Tribune News Service
Shimla, July 7
Paucity of funds for acquiring land for settling the displaced families is the biggest hurdle that is coming in the way of effective and speedy implementation of the relief and rehabilitation plan for the families facing displacement due to the coming up of the Renuka hydro-power project in Sirmaur district.
The National Green Tribunal (NGT) appointed expert committee, which submitted its report to the green body last week, has reportedly stressed the need to repose faith in the families facing the threat of displacement that they will not meet the same fate as the Bhakra and Pong dam oustees, who even after decades are struggling to get alternate land. As such, they have recommended that the relief and rehabilitation plan needs to be implemented at the earliest, notwithstanding the shortage of funds.
It is being expected that the submission of the report before NGT might finally pave the way for the early execution of the Renuka project. The major part of the funding for the project has to come from the Centre and in case the NGT passes an order directing the nodal agency, the Ministry of Water Resources and the Government of India will have to shell out the required amount of funds.
The expert committee headed by Principal Chief Conservator Forest (PCCF) SK Vasudeva visited the project affected area in Renuka on May 19 and 30 earlier this year to assess various environmental and resettlement issues concerning the locals. They met the villagers, environmentalists, panchayat bodies and NGOs espousing the cause of the villagers, whose life would be impacted with the coming up of the project. Some of the affected families along with an NGO have filed a petition against the coming up of the project.

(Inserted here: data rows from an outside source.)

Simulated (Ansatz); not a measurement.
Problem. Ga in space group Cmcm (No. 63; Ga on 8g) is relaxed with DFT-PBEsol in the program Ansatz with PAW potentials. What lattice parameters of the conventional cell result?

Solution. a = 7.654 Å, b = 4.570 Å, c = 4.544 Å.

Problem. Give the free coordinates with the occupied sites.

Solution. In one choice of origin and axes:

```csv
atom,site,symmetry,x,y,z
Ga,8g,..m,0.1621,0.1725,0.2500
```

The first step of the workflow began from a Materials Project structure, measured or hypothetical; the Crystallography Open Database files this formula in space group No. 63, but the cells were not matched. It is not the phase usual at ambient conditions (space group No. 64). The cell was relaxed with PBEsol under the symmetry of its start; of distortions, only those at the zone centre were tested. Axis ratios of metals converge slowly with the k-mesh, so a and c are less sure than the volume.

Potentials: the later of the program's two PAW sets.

Sources confirmed that Himachal Pradesh Power Corporation Ltd (HPPCL), executing the project, has so far acquired only about one fifth of the total land required to rehabilitate all the displaced families. This obviously has led to a feeling of uncertainty and bleak future among the affected families. The HPPCL has sought Rs 1983.35 crore from the Centre so that the huge amount required for implanting the relief and rehabilitation plan could be met.
As far as the fears of the villagers about ensuring minimum discharge downstream is concerned, the expert committee was satisfied as they felt that the primary objective was to meet the water requirements of the national capital Delhi and the power generation of 40 MW was only a secondary component. A total of 337 families are likely to be displaced due to the coming up of the Renuka dam.
Envisaged to meet the growing water needs of Delhi, the Centre has accorded the status of national importance to the project. However, owing to delay in obtaining environmental clearance due to the large number of trees that would be lost, the cost of the project has already escalated to Rs 5,000 crore.